Does Britain really need more hate crime laws?

29 September 2020

11:52 PM

29 September 2020

11:52 PM

Free speech requires a leap of faith: a belief that even if bad speech does harm, the good done by allowing people to say what they think clearly outweighs it. You either have that faith or you do not. Unfortunately it seems that the Law Commission does not, at least if a recent document it brought out on hate crime and hate speech is anything to go by.

In England, laws governing hate speech – which make it criminal to say offensive things to particular groups – are fairly limited in scope. You must not say or publish anything threatening, abusive or insulting which is aimed at stirring up racial hatred, or which is likely to do so; and you must not say or publish anything threatening with the intent of fomenting hatred based on religion or sexual orientation. That is it. Apart from a few provisions about causing alarm or distress to people in general, and a notorious law – section 127 of the Communications Act 2003 – making it a crime to post anything grossly offensive on the internet. But keep away from these and, broadly speaking, you can say what you like in Britain.
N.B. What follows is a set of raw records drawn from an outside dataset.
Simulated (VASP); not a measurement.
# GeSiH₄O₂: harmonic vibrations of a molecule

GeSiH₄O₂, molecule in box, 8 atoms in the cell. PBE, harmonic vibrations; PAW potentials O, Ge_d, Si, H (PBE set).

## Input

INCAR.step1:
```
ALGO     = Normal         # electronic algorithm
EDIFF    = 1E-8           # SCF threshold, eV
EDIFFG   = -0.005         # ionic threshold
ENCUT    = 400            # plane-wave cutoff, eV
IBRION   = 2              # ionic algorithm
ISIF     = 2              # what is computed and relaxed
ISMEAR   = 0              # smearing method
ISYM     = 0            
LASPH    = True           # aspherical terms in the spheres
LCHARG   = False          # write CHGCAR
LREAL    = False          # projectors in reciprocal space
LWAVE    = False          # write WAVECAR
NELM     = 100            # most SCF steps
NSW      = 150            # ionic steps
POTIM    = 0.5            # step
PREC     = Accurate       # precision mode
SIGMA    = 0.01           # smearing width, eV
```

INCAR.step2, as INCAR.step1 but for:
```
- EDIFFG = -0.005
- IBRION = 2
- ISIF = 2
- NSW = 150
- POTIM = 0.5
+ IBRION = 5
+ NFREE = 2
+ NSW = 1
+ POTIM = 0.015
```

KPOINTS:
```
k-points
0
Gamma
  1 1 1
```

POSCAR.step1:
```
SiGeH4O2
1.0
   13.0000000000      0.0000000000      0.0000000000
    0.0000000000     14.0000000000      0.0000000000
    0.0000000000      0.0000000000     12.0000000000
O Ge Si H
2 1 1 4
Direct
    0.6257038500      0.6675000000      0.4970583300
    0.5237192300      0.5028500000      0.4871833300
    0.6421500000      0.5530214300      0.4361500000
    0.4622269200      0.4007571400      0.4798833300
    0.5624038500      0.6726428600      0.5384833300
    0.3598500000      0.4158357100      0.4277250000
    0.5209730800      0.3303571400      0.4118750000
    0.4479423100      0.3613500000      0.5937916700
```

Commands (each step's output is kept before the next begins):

But is the Law Commission troubled by the existence of this degree of freedom? Its 530-page consultation paper is replete with references to hate crime reported to police and the awful effects of insults on members of marginalised and oppressed groups. Having turned to a detailed listing of the limits which the European Convention on Human Rights allows states to place on free speech (unfortunately a rather long list), its preliminary prescription is drearily predictable. The problem is the lack of proper controls on hurtful speech. The solution? An enormous extension of what we are not allowed to say about each other. If you have followed the difficulties surrounding the Scottish hate crime bill, all this will be depressingly familiar.

First, chapter 18 of the report suggests trans people, asexuals, non-binary people and women could be added to the list of disadvantaged groups people are not allowed to insult. The latter apparently come in, not because of widespread hatred for women on account of their sex (which is vanishingly rare) but because of what is referred to as ‘gendered online harassment’, and an apparent epidemic of misogyny expressed by incels (since you asked, an incel is a bitter and involuntarily celibate man). The need for extension does not even necessarily stop there. There is, the Commission suggests in chapter 14, a case for going further and including such groups as humanists, sex workers and members of ‘alternative subcultures’ such as goths. The mind boggles.


Secondly, the current need (except in cases of race) to show an intention to stir up hatred in order to convict a person of hate speech (rather then a mere tendency of his words to do so) is brushed aside as a tiresome restriction that, in the Commission’s words, would place an ‘undue burden’ on prosecutors. If the Commission has its way, the result would be that a tweet or blog entry innocently intended could land the person making it in court on a criminal charge (and a serious one: the stirring-up of hate offence currently carries a maximum sentence of seven years in prison) if a court later decided that it was likely to incite hatred of, say, transgender people and the accused ought to have realised this fact.

These two worrying points aside, there are other remarkable features of the document.

Radio stations should have to vet every programme they buy in case it contains inflammatory material; if they don’t and it does, then they too should be guilty of a crime.

The present law takes the understandable position that the criminal law should not prevent you boring your family with your views, or barge into pillow-talk or dinner-table badinage; this means that hate speech offences do not apply to things done within someone’s house. The Commission has no time for petty protections of this sort; it solemnly suggests that if you aren’t allowed to incite someone to commit crimes merely because you do so in the confines of your own home, you shouldn’t be allowed to say bad things there either. So there.

It is depressing that the Law Commission appears to take the dismal view that free speech is problematic and the European Convention on Human Rights’ protection of it a necessary limit on people’s freedom to say what they want, rather than a minimum to be exceeded. But this is the kind of view that we have come to expect from the Commission, a congeries made up of earnest law professors.

However, there is one ray of light; this report is a consultation paper. Not only can you say what you think of it, but the Law Commission actually wants to know. Spectator readers who value freedom of speech might well care to take up their invitation.